Saturday, August 18, 2007

Some days....

Some days it's difficult to find the words to blog with. Other days there isn't enough time to write it all down. Sometimes enjoyable, other times a chore. Relentlessly I plug away, bashing the keys and allowing thoughts to become tangible.

Today is an easy day.

I'm recording some programmes from my Sky+ machine onto some DVD discs - namely a bunch of Doctor Who series two episodes. It's about six thirty in the evening. Inbetween babysitting the recording sessions, I go to make coffee.

Outside it's grey. Drizzly rain, pale grey clouds, wet stone slabs. The kettle is boiling, and in the interim period (where I am sure I would have smoked a cigarette in a previous incarnation) I pick up a bamboo skewer and rake it across the metal of a kitchen draining device. An improvised percussive instrument.

Outside the window, in the shrubs and ferns of my garden, I fix my eyes, searching for the tell tale shudders that indicate the presence of a feathered friend. I watch a sparrow fly under a shrub and turn and fly straight back out again. Something or someone disagreed with the little chap. I drop the bamboo skewer and crane my neck and strain my eyes for a sign of what else could be in there.

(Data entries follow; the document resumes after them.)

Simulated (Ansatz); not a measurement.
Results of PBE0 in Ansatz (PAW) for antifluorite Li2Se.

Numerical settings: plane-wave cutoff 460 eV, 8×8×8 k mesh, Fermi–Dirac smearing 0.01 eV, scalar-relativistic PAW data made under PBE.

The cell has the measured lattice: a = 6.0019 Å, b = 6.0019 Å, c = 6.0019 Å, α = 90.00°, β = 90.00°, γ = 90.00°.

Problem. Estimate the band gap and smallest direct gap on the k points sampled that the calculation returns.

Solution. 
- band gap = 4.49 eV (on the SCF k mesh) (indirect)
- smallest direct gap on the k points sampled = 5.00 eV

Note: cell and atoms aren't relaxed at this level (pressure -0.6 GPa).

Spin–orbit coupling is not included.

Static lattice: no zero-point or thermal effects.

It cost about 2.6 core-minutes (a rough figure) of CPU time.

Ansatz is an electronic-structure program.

The smallest of garden birds comes into view. About the size of a very small mouse, and the same colour, it's the wren. My favourite garden visitor (besides the hedgehogs of course). I watch the little wren as it perches on a plant pot and takes a sip of rainwater. It drops down onto the slimy Yorkshire stone flags in front of my kitchen window. Out of sight.

I move across to the end of the windows, and see the bird on the floor. The wren is taking a bath in a small pool of water that's collected in the worn corner of a stone paving slab. The water no deeper than a couple of millimetres is ample for this tiny creature.

Awesome. Priceless.

The bird finishes its bath and hops up onto a ladder. Feathers puffed out, it's now about the size of a golfball. I can see the little spots on the feathers and a droplet of water on the end of her beak. She shudders the spray of water off and flies away.

1 comment:

  1. you. are. a. truly. great. bird. watcher. perhaps. the. greatest. of. them. all. move. over. bill. oddie. you. should. be. on. springwatch.